Data crunch: UK charities are feeling the strain of defined benefit funding – with the average FRS102 pension deficit equalling almost a fifth of unrestricted assets across the 40 largest charities by income in England and Wales.
Most charities are moving in line with their corporate counterparts, finding opportunities to reduce risk and manage DB costs.
However, they also face several challenges unique to the third sector, such as fundraising pressures.
It’s quite difficult for charities to raise income to pay for a pension deficit… if you’re paying money to the cats and dogs home, you want the money to go to the cats and dogs home
David Davison, Spence & Partners
Hymans Robertson research published earlier this month found that the average pension deficit is 18 per cent of unrestricted reserves.
The consultancy highlights that the relative size of this deficit is much bigger for these organisations than for the average FTSE 350 corporate, where the DB deficit is only 1 per cent of market capitalisation.
“It’s clearly not completely like-for-like analysis, but 18 per cent of unrestricted reserves is far more material than 1 per cent of market cap,” says Alistair Russell-Smith, partner and head of corporate DB consulting at Hymans Robertson.
Donors uninterested in funding deficits
Charities can only use restricted reserves for specific purposes. For example, donations made for a particular project may not be used for anything else.

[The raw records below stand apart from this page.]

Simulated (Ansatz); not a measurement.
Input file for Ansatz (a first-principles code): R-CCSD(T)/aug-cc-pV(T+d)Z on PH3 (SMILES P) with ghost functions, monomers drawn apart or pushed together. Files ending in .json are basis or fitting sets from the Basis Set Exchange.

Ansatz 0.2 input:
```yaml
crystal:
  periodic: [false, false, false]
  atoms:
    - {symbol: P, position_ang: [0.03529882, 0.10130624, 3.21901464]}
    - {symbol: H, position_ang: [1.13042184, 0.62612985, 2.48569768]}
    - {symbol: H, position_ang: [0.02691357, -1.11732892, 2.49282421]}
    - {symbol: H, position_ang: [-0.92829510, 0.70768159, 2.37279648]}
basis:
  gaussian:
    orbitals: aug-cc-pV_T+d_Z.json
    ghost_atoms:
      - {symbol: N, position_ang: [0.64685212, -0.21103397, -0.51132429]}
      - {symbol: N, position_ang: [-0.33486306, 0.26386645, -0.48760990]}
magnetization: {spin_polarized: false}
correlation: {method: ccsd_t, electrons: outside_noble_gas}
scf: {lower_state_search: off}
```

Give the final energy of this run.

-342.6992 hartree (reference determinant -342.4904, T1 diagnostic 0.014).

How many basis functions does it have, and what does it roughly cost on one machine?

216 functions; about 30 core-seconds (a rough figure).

Unrestricted reserves, on the other hand, are the funds that a charity can spend on any of the organisation’s charitable purposes.
The charity trustees usually have complete discretion as to how they will use this money, such as channelling some into DB pension scheme funding.
David Davison, a director and owner of Spence & Partners and a charity pensions expert, agrees that the comparison between charities and FTSE 350 companies is not like-for-like, but notes that it is fair, given that a charity’s “unrestricted reserves are effectively… there to provide extra costs, such as funding extra money to the pension scheme”.
Charities have a number of specific issues when it comes to DB pension funding. One is that “it’s quite difficult for charities to raise income to pay for a pension deficit… if you’re paying money to the cats and dogs home, you want the money to go to the cats and dogs home”, Mr Davison says.
He adds that most charities are in quite a delicate balancing position in terms of managing the income and the pension deficit over a very long period of time.
Nevertheless, “18 per cent of broadly unrestricted income is still, in the grand scheme of things, relatively small”, Mr Davison adds.
Costs must be stemmed
Using security and contingency planning is an important way in which charities can address their DB burden, says Mr Russell-Smith.
There are also a number of ways to reduce costs, such as transferring to a DB master trust.
“Some charities do have reasonably well-funded schemes; they’ve taken off some investment risk and the priority then becomes: ‘We just need to run this off as efficiently as we can and reduce the running costs as much as we can’, and transferring to a master trust can be a very effective way of doing that,” Mr Russell-Smith says.